“Big data” is collected from many sources in real-time, but is processed after collection in batches to provide information about the past. Modern apps, however, need to respond to events happening now, not to yesterday's news. To do this they use a “fast data” pipeline, which processes data as it is collected to provide real-time insights.
Implementing a fast data pipeline can enable your modern app do amazing things, but it also poses challenges that aren’t a problem when you’re dealing with big data alone. Building your fast data pipeline—and the app that it supports—on top of the Datacenter Operating System (DC/OS) can help alleviate some of these challenges.
Fast data requires many different components, which each have different requirements and prerequisites. DC/OS allows you to provision these components with a single click or command.
When you rely on fast data, every second counts. You need your fast data pipeline to be more resilient than the infrastructure it runs on, and DC/OS provides that resiliency.
Maintaining enough infrastructure to handle data-processing peaks can be expensive. DC/OS allows you to scale up critical micro-services during peaks, and schedules extra resources efficiently during troughs.
Provisioning the different data services that comprise a fast data pipeline (message queues to track data streams, processing programs, and databases to store results) can be a huge challenge, because each service has it's own specific requirements. DC/OS abstracts away the details and allows you to provision and run all of these services on a common set of resources with your containerized or legacy app. You can install most data services in the DC/OS universe with a single click in the GUI or single command from the CLI. When provisioning data services is easy, you can experiment with multiple options, allowing you to optimize your pipeline for speed and performance—not provisioning time.

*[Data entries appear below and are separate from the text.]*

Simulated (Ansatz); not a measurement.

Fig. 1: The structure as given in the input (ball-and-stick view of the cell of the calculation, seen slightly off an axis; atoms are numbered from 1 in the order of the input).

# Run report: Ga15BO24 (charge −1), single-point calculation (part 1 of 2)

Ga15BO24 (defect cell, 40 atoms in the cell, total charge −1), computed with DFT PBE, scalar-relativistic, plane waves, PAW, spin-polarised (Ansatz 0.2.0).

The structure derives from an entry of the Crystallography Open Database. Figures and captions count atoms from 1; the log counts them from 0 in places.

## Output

If you are processing big data when a server in your data center fails, you have time to reschedule your process. But when you depend on fast data, every second counts. DC/OS provides a resilient architecture that automatically reschedules tasks that were running on failed nodes. Even under normal conditions logging, debugging, and metrics gathering are essential for smooth operations. With the release of 1.9, DC/OS will provide easily queryable APIs which will be able to send operational data to your choice of visualization tools.
Big data data is processed in batches, which gives you control over the amount of processing power that you need at any given time. But fast data can be unpredictable, and the amount of processing power you need can vary from moment to moment. DC/OS allows you to scale apps up, down, and out safely. It maximizes server efficiency during peak times, which saves you money and guards against downtime.